Personal Responsibility within a Community of Hikers


Another hiking season begins at the Kick-Off.

Cheryl Strayed is not alone in her tale of setting out unprepared for a major long-distance hike.  Many thru-hikers relate tales of mistakes and escapades they made while learning the ropes of extended backpacking.  There should be a distinction drawn however between making honest mistakes as part of a learning process, and rationalizing thoughtless actions out of a sense of deliberate helplessness.

Writing in Wild, Strayed is quite candid in relating how before her hike she refused to accept responsibility for her testy relationship with her mother, her failed marriage or her substance abuse.  Once on the trail, Strayed describes adopting a similar sense of powerlessness to justify her hapless approach to hiking.

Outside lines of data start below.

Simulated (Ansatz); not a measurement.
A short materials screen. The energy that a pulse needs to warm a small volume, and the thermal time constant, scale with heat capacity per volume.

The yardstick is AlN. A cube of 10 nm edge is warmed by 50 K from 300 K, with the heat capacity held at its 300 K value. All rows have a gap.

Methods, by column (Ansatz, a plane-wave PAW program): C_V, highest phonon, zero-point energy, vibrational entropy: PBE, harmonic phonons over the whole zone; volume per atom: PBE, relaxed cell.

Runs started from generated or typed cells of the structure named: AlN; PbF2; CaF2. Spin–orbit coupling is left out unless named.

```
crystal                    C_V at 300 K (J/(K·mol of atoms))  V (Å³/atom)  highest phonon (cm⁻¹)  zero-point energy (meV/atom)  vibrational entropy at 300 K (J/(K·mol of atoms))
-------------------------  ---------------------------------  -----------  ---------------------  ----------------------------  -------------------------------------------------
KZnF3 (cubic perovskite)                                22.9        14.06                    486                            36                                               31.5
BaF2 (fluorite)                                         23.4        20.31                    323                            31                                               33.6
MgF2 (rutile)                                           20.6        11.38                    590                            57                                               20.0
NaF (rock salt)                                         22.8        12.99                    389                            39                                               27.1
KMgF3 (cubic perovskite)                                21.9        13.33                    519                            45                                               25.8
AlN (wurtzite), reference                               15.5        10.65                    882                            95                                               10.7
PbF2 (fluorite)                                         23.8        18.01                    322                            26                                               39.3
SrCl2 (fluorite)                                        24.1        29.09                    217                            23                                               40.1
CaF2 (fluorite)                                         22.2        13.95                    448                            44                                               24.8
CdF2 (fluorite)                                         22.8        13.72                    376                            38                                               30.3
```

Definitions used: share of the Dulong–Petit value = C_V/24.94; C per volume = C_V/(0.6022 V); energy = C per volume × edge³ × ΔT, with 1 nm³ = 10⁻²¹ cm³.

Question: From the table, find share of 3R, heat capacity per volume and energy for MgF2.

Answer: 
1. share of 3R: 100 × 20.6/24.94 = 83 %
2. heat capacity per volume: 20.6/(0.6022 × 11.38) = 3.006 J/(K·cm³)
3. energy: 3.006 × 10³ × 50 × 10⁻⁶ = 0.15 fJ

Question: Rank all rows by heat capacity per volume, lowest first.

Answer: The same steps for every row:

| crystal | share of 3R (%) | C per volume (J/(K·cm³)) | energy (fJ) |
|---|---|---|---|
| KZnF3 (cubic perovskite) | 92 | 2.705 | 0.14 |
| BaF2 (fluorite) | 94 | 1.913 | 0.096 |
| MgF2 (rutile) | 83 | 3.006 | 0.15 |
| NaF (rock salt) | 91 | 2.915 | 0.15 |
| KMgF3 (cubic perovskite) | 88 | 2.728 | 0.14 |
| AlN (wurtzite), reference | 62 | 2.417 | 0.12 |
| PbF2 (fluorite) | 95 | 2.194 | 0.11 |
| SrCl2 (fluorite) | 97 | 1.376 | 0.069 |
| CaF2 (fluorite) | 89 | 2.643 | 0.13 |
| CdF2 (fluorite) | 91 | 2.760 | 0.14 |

Unfortunately, self-destructive behavior is evident in all corners of our society.  From the college student who flunks out of class because maintaining their drinking habit is more important, to the city dweller who adopts a large-breed dog that they have neither the time, nor the means to properly take care of, careless decision making seems to be all too commonplace in our culture.  So if the rationalized, irresponsible behavior depicted in Wild is so common in our world, why are we picking on Cheryl Strayed?

Life-long friendships often begin on the trail.

Life-long friendships often begin on the trail.

Even though Strayed only hiked 1000 miles of the PCT, she still became a member of a community of long-distance hikers.  By sharing the trail, campsites, restaurants, and motel rooms with other hikers, one inexplicably becomes a part of this unique, nomadic community.  Within this community it becomes quickly clear that we all have an unanticipated impact on each other, both positive and negative.  These actions extend from the practical, such as conservation of campsites, to a greater impact on the community at large.  It is undeniable that one hiker’s words and actions can influence the reputation of all hikers.

Since the actions of one community member so often impact others, we can view the release of Wild as an opportunity to use Strayed’s story as an example to call attention to destructive behavior on the trail.  While certainly none of us are perfect, we are also not accomplished best-selling authors.  Certainly most of hikers have escapades of their younger days they would rather forget.  Strayed’s willingness to lay her hapless story out on the table for so many to read invites some scrutiny, even if for the most altruistic of purposes.

Some may argue that if an individual chooses to engage in self-destructive behavior that is their choice.  Freedom is a paramount value in our culture, and many believe that their actions only affect themselves.  The truth is that none of us live in a bubble.  So often the behavior of one person has a ripple effect of unintended consequences on others.

Being a natural wilderness environment, the PCT possesses a certain fragility that is easily upset by thoughtless users.  Likewise, the community of hikers often rub off on each other.  From issues such as the management of personal waste, to conduct in public settings, the actions of one hiker reflect on the integrity of the larger community as a whole.  Hopefully Wild inspires us all to hike to a higher standard of thoughtfulness.